THE UNIVERSITY OF NORTH CAROLINA AT ASHEVILLE
Statement of Faculty Senate Action:
APC 24: Changes in Pre-Law Catalog Listing
Effective Date: Fall semester, 2001
Second sentence of Pre-Law Program on page 47 of 2000-2001 catalog that reads "Although the majority of students going on to law traditionally major in Political Science, History, or Economics, UNCA graduates in fields as diverse as Psychology, Mathematics, Literature, Management and Classics have done well in law schools throughout the nation."
"Accordingly, undergraduates interested in the law have majored in a wide range of disciplines at the University and have gained acceptance to law schools throughout the nation."
The impact will be to encourage majors from all disciplines throughout the University. No future staffing needs or course offerings should be affected.
The language was originally placed in the catalog twenty years ago when the University had fewer programs and majors. The new proposed language reflects the growth and development of the University and its programs over the last two decades. Moreover, the new language seeks to be inclusive and not exclusive, thus de-emphasizing the importance of any particular major to admission to law school. Lastly, the new language also encourages diversity in majors who want to further their careers in the law, an appropriate affirmation for the University's liberal arts mission and also a more accurate representation of the changing nature of the profession itself.
Delete: The entire second paragraph beginning with "Any student..'
Theoretically, the deletion of the 90-hour requirement eliminates the possibility of any student at the University enrolling in an accredited law school with such a concurring program, but, in practice, the impact would be nil since no such programs exist today. Moreover, in more than twenty years only one student actually enrolled in such a program, now defunct, yet at least five or six students ask about the program each year. The elimination of the program would not affect future staffing or course needs.
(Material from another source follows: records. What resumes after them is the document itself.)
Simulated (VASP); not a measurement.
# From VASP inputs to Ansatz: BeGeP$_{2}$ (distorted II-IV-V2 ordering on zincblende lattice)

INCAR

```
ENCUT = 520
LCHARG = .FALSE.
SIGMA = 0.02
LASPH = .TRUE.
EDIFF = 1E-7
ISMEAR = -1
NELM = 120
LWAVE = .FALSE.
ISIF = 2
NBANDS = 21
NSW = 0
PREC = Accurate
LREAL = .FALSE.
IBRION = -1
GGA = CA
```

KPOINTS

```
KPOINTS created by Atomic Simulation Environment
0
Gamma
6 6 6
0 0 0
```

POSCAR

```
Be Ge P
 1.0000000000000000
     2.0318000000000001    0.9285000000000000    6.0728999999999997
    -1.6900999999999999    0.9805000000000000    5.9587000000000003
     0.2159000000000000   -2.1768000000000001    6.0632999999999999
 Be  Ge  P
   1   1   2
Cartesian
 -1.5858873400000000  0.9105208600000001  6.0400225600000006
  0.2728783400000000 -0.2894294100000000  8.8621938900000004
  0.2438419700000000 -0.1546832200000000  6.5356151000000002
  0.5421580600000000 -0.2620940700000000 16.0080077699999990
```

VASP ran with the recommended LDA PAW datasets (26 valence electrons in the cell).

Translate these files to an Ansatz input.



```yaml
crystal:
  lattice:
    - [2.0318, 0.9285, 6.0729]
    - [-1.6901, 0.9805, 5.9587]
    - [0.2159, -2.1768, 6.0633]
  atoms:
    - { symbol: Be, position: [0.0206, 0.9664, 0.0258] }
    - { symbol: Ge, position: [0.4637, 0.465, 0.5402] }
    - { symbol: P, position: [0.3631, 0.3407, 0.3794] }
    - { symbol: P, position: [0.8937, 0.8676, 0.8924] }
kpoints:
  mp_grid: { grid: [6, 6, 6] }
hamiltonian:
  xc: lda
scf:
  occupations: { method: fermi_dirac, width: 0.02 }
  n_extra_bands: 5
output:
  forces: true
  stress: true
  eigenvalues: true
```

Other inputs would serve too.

One of a number of conditional programs begun by law schools thirty years ago when few students applied and they had a need to fill seats, the "3 + 3" program has been set aside by almost all the nation's currently accredited 182 law schools. Thus, the catalog statement misleads students by implying that such programs exist, that they can skip their senior year and apply directly to law school, and that, somehow, UNCA has agreements with law schools allowing this. At an earlier stage of its development, the University appropriately might have encouraged such admissions, but now, as a recognized leader in undergraduate education, students should be advised that, if they stay at the University and complete their degrees, they will be stronger candidates overall for admission to professional and graduate schools.